Defeat
And Its Consequences
By Mani Shankar Aiyar
The
Indian Express
12 December, 2003
Kudos
to the BJP for overturning what most agreed was a certain Congress victory
in Rajasthan and Chhattisgarh and a possible retention by the Congress
of Madhya Pradesh. The Congress is, of course, beaten and the
pollsters more so.
But what next? Installed
cheek-by-jowl to Narendra Modi, we now have Uma Bharti. In the aftermath
of Godhra, Ratlam in next door Madhya Pradesh was calm while Vadodra
and Ahmedabad, much further away from Godhra than Ratlam, were in flames.
There are quite as many Hindus in Madhya Pradesh and Rajasthan as in
Gujarat. Yet, Narendra Modis twist to Newtons law ran out
at the Gujarat-Madhya Pradesh border as it did in the few kilometres
between Himmatnagar, Gujarat and Mount Abu, Rajasthan. And next to Narendra
Modi and Uma Bharti, we have Judeo Raj. The man is known less for his
preference for Cash over God than for the shuddhi movement he has unleashed
among the Christian tribals of Chhattisgarh. If Godhra had happened
in February 2004 rather than February 2002, would Madhya Pradesh and
Chhattisgarh have been spared the Modi version of dharma raj?
Now that the causes
of the election outcome have been analysed to death, spare a thought
for the consequences of that outcome. While much of the media has been
trumpeting the victory of development issues over Hindutva,
the Hindutva brigade have installed three of the ugliest faces of communalism
in Gujarat and Madhya Pradesh, and virtually handed over Chhattisgarh
to the tender ministrations of Dilip Singh Judeo. (I exempt Rajasthan
because Vasundhara is not Uma Bharti: her oratory is prachar; Umas
is pravachan. But how long will Vasundhara last? And will the vile forces
of saffron let her be herself?)
To imagine that
a sadhvi swathed in saffron has suddenly changed into a professor of
economics, like a duckling transforming into a swan, would be naivete
of the highest order. For who can forget the hideous grin on Uma Bhartis
face as the Babri Masjid was demolished brick by shameful brick? However
sotto voce their Hindutva might have been during the election campaign,
the establishment of a Hindu Rashtra remains their core agenda. Yes,
there are relatively modern faces in the BJP. But Vasundhara is the
only one chosen from among the moderates. With due deliberation have
been foisted in three adjoining seats the second rung leadership
of the BJP. This second rung is committed to the worst excesses of Hindutva.

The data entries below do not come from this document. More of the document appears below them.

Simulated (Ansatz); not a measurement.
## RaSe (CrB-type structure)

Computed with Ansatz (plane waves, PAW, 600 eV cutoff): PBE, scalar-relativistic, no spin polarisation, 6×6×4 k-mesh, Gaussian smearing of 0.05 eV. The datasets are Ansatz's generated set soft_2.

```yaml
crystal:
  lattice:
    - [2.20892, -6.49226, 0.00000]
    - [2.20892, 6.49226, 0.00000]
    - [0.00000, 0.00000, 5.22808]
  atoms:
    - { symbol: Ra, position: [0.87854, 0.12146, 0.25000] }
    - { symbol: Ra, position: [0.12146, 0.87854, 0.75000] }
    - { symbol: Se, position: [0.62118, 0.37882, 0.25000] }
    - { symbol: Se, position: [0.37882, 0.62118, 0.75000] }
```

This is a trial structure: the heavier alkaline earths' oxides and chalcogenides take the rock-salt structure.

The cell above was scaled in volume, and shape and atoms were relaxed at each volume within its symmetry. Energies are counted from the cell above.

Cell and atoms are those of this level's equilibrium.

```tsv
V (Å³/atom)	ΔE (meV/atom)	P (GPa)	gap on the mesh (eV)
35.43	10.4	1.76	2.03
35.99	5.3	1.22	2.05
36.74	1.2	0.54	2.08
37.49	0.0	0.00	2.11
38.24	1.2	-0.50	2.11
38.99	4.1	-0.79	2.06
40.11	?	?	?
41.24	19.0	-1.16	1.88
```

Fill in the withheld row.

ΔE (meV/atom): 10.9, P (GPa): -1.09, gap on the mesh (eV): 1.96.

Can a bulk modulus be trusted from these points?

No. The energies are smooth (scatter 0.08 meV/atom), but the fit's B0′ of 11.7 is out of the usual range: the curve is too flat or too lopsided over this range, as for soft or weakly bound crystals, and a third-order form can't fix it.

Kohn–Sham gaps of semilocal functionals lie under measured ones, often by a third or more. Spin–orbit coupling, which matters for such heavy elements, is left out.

Next only to Modis refusal to regret the massacre of the minorities
in Gujarat was Uma Bhartis stout and unrepentant defence of the
horrors of Gujarat. And Father Graham Staines brutal murder was
the inevitable outcome of the hateful propaganda poisonously spread
by Judeo and his ilk.
This second rung
has been carefully insinuated into office against the day the BJP hopes
to capture power on its own, so that when it whips out its real agenda
of altering the nationhood of India, its apparatchiks will be in place.
I do not for a moment believe the Hindus will vote for Hindutva, for
even in 1999 the best the BJP could do was secure 180 seats. Except
in Venkaiah Naidus flights of fancy, the BJP is as far from 300
seats in the next Lok Sabha elections as the Congress is from 272. But
as the BJP edges towards their goal of absolute unfettered power, the
more dangerous becomes the prospect of an India ruled by those of the
colour of Modi, Bharti and Judeo.
There is, therefore,
no alternative to recognising that the BJP must be stopped in its tracks
as firmly as Hitler should have been in 1932. But because conservatives
and clerics of various hues entered into coalition arrangements with
the Nazis, Hitler won the elections of January 1933. I have always seen
something symbolic about Hitler having become chancellor on the same
day as Gandhiji was assassinated 15 years later 30 January. Our
LPG lobby liberalisation, privatisation, globalisation
is so enamoured of the right-wing benefits the BJP promises to confer
on the fat cats that one fears they will back the BJP for the same reason
that Krupp and Daimler backed Hitler. It is only an unprincipled coalition
that has brought the BJP six years of power at the Centre. The NDA alliance
might in the next round change something of its components but the BJP
will never be lacking for partners who sleep with the enemy.
Therefore, it is
imperative that the enlightened element of our public life recognise
that the next Lok Sabha election is less about winning the election
than about stopping the BJP from winning. And the lesson must first
be learned by the Congress. For without the Congress, there is no stopping
the BJP. Therefore, the fulcrum of an alternative alliance has to be
the Congress, not a go-it-alone Congress but a Congress which works
the coalition dharma. Remember, in all three states which the Congress
lost, the massive slide in the Congress vote went only marginally to
the BJP; the bulk of the transfer was from the Congress to regional
or sectional outfits and Congress rebels. So, the Congress lost,
but the BJP did not win. It was the split in the non-BJP vote which
took the BJP vote over the top. An alliance to consolidate the non-communal
vote would, therefore, be a winning combination.
Of course, the Congress
has no experience of coalition politics at the Centre, but it does have
a fund of experience of coalition politics in the states. That could
be drawn upon provided potential partners are willing to eschew
the anti-Congressism on which they have flourished. Also, if alliances
become the route for poaching on each others territories, then
an alternative alliance cannot hang together and its component parties
will hang separately. If, however, it is possible to forge an alliance
of mutually reinforcing strengths, that would electrify the political
landscape. A progressive secular alliance might still come to be pitted
against the National Democratic Alliance. The Congress offered to go
down this path at Shimla and has reiterated this at last Sundays
meeting of the Congress Working Committee. The weeks to come will determine
whether that is, in fact, feasible.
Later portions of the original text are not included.